I'm using the following code to run the Java MapReduce application in an AWS EMR. Now, I need to run this in the TEZ engine, not the MapReduce engine. When I changed the mapreduce.framework.name
property to yarn-tez
and tested it against a smaller data set it worked. But when I run the application against a much higher data set it executes the map jobs 100%, but reduce jobs are stuck at 0% when I check the application status using yarn application -status
command, it's showing as the progress 0%. Will you be able to help me to understand the issue here?

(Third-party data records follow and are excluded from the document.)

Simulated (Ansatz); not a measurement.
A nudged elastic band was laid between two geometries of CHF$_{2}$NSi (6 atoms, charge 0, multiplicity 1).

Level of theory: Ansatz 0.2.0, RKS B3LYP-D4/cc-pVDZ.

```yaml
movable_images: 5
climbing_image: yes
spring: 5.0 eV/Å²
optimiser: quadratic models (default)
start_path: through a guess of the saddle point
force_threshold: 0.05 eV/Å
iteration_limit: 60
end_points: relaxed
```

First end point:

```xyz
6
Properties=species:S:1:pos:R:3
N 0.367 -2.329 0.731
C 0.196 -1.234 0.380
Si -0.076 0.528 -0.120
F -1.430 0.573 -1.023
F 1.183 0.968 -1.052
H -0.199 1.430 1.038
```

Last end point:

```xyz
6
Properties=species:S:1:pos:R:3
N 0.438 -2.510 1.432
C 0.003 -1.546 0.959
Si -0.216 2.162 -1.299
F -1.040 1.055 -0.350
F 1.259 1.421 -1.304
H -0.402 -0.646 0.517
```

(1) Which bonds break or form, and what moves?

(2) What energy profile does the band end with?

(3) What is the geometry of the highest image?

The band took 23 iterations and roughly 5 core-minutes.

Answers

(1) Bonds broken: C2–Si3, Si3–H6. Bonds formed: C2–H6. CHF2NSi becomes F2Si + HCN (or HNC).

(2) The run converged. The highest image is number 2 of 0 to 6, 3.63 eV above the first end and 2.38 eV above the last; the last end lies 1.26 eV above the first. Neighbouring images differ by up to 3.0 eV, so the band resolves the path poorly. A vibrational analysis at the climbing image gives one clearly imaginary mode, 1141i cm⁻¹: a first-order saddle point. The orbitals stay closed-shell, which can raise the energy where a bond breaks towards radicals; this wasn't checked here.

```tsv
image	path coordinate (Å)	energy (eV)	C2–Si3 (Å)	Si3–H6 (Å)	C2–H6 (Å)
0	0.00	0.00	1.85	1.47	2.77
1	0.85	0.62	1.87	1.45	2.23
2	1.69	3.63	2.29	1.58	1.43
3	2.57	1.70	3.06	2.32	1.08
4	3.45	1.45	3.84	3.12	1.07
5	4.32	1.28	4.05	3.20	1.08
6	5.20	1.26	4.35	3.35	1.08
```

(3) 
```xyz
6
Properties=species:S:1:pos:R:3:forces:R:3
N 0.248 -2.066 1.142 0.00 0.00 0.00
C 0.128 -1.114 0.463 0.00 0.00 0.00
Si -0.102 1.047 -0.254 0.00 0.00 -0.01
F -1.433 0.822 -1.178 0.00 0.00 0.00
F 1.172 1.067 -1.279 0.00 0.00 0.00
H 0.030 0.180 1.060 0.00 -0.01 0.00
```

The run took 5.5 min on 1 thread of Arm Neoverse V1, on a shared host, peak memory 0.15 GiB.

public class MyFirstMapReduceMain {
public static void main(String[] args) {
try {
String inputSource = args[0];
String outputResult = args[1];
String hostName = args.length > 2 ? args[2] : "localhost";
String port = args.length > 3 ? args[3] : "10000";
String database = args.length > 4 ? args[4] : "hive_test_db";
String username = args.length > 5 ? args[5] : "";
String password = args.length > 6 ? args[6] : "";
String appType = args.length > 7 ? args[7] : "";
Configuration conf = new Configuration();
conf.set("reducer-hive-host", hostName);
conf.set("reducer-hive-port", port);
conf.set("reducer-hive-db", database);
conf.set("reducer-hive-un", username);
conf.set("reducer-hive-pw", password);
conf.set("mapreduce.framework.name", "yarn-tez");
conf.set("mapreduce.input.fileinputformat.inputformat", "org.apache.hadoop.ql.io.RCFileInputFormat");
conf.setInt("mapreduce.task.timeout", 1800000);
conf.setInt("mapred.task.timeout", 1800000);
Job job = Job.getInstance(conf, "MyFirst MapReduce Job");
setTextOutputFormatSeparator(job, "|");
job.setNumReduceTasks(Integer.valueOf(reduceCount));
job.setJarByClass(MyFirstMapReduceMain.class);
job.setMapperClass(MyMapper.class);
job.setReducerClass(MyReducer.class);
job.setMapOutputKeyClass(Text.class);
job.setMapOutputValueClass(Text.class);
job.setOutputKeyClass(Text.class);
job.setOutputValueClass(Text.class);
job.setInputFormatClass(TextInputFormat.class);
job.setOutputFormatClass(TextOutputFormat.class);
FileInputFormat.setInputPaths(job, new Path(inputSource));
FileOutputFormat.setOutputPath(job, new Path(outputResult));
if (job.waitForCompletion(true)) {
HiveHelper.loadOutputToHiveTable(new Path(outputResult), hostName, port, database, username, password, "output_hive_table");
} else {
System.exit(1);
}
} catch (Exception e) {
log.error("Exception occurred when executing MyFirstMapReduceMain", e);
}
}